According to figures published by HM Revenue and Customs (HMRC), the number of people who live in the UK but pay no tax on their offshore income has fallen to a record low.
Since last year, the amount of tax paid by non-domiciled (nom-dom) individuals has fallen dramatically to £7.54 billion, down from a record high of £9.49 billion last year.
HMRC reports that 78,300 individuals claimed nom-dom taxpayer status in the UK in their self-assessment tax returns in 2017-18, a 13.5 per cent decrease from 90,500 in 2016-17. As a result, their status led to a £2 billion decline in the taxes paid to the exchequer.
Non-dom individuals are taxed only on income and capital gains which arise in the UK, paying UK tax only on money remitted into the country, while the vast majority of taxpayers who are considered to be domiciled pay tax on income and capital gains whether they arise in the UK or abroad.

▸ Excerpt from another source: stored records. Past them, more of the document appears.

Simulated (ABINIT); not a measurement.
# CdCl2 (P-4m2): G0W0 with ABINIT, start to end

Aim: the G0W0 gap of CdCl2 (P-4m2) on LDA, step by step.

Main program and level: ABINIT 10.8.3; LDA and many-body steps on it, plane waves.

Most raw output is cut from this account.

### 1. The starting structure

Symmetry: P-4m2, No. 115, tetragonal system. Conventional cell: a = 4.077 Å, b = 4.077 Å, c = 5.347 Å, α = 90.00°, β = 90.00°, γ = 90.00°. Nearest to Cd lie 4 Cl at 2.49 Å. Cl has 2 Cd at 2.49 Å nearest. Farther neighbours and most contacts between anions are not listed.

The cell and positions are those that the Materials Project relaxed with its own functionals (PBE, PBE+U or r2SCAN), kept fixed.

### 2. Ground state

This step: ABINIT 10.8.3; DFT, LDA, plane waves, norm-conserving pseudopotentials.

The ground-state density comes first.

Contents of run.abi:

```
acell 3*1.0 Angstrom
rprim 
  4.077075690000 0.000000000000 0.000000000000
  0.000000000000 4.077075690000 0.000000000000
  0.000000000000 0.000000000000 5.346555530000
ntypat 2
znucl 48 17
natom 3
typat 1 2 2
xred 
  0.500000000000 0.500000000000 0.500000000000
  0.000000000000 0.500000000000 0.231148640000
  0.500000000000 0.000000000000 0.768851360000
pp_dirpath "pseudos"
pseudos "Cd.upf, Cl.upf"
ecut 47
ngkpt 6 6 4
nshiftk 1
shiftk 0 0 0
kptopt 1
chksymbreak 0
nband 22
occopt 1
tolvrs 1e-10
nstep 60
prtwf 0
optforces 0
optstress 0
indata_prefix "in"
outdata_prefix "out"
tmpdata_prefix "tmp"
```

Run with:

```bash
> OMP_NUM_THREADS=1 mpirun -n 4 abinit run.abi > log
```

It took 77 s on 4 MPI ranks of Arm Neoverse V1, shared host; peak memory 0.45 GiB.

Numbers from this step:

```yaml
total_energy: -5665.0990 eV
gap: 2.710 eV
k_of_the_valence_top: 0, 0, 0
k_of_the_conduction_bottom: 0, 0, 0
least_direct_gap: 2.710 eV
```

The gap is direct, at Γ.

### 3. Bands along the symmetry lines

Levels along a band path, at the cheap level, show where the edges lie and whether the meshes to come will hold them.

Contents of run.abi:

HMRC said the number of non-doms had also fallen because some had chosen to change their status to be UK-domiciled after the Government introduced an annual “non-dom levy” of between £30,000 and £60,000.
The levy which came into effect in April 2017, allows non-doms to continue to pay no tax on offshore income and capital gains unless they bring the money to the UK.
The Institute for Fiscal Studies thinktank found that the proportion of the top one per cent of highest-income taxpayers who live in London had increased by a fifth since the early 2000s.
London had the largest non-dom taxpayer population in 2016-17 with 58 per cent of non-dom taxpayers residing there, accounting for 76 per cent of all income tax, capital gains tax and NICs paid by non-doms.
An HMRC spokesperson said: “We believe those who choose to live in the UK for a long time should pay taxes here like everybody else. That’s why we changed the rules so that individuals who have been resident in the UK for at least 15 out of the last 20 tax years are now deemed to be domiciled in the UK.”